DR. CRAIG: You don't have the concept of the relation of identity though, Dale. You can say here are three balls . . .

DR. TUGGY: Dr. Craig is the only one who thinks that no ancient person except maybe Aristotle and a few friends had a concept of identity.

DR. CRAIG: The modern relation of identity.

DR. TUGGY: It's part of Trinitarian confessions to say that the Father's different than the Son’s different than the Spirit, and all the Trinitarians who study philosophy in modern times say, yeah, that's a denial of identity. So the anti-modalist premise of just any standard Trinitarian thinking employs the concept of identity by denying the identity of the persons.

KEVIN HARRIS: And again the moderator steps in to move things along but I can tell that you have plenty more to say.

DR. CRAIG: Sure. It is certainly true that people have a primitive concept of identity – that everything is identical to itself. But the ancients did not have a grasp of the modern relation of identity as explained by William and Martha Kneale in their text on the history of logic – The Development of Logic. And that would be very easy to refute. If Kneale and Kneale are wrong about that, all you have to do is provide a citation by an ancient author in which he expresses the modern relation of identity as a reflexive, symmetric, transitive, and Euclidean relation. And you won't find it. Now, the doctrine of the Trinity is unproblematic unless you interpret statements like the “Father is God” as an identity statement rather than as a predication of deity. We have every reason to think that the New Testament authors were not making identity statements. For example, John says “the Father is the only true God” (John 17:3). But he also says that “Jesus Christ is the true God and eternal life” (1 John 5:20). Now, if these were identity statements then the transitivity of identity would imply that Jesus Christ is the Father which John would have vigorously repudiated. So these are not identity statements. These are predications of deity, and therefore are logically unproblematic. Unitarianism stands or falls with this assumption that the New Testament authors are making identity statements rather than predicating statements.

KEVIN HARRIS: I've heard it said that every major cult and aberrant Christian group begins with a misunderstanding or a corruption of the concept of God. So defending the Trinity is certainly a priority. I'm thinking if Dale Tuggy continues to have influence and becomes popular, the Christadelphians will be referring to him, the Jehovah's Witnesses will. Our Mormon friends. All of these will be saying, “Hey! See there? We have this Christian scholar who agrees with us.” So it is important to defend the Trinity. To sum up your approach to the Trinity, it is based both on scriptural teaching and philosophical introspection.
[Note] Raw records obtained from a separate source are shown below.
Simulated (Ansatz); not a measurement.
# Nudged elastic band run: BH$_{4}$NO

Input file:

DR. CRAIG: That's correct. Scripturally speaking, I think that the New Testament teaches that there is only one God and that there are exactly three persons (Father, Son, and Holy Spirit) who are properly called God. Philosophically, I think this makes perfect sense to think of God as an immaterial, spiritual, tri-personal substance. So the view that I defend in the book I call “tri-personal monotheism.” It seems to me that that is a perfectly coherent formulation or model for understanding the doctrine of the Trinity.[1]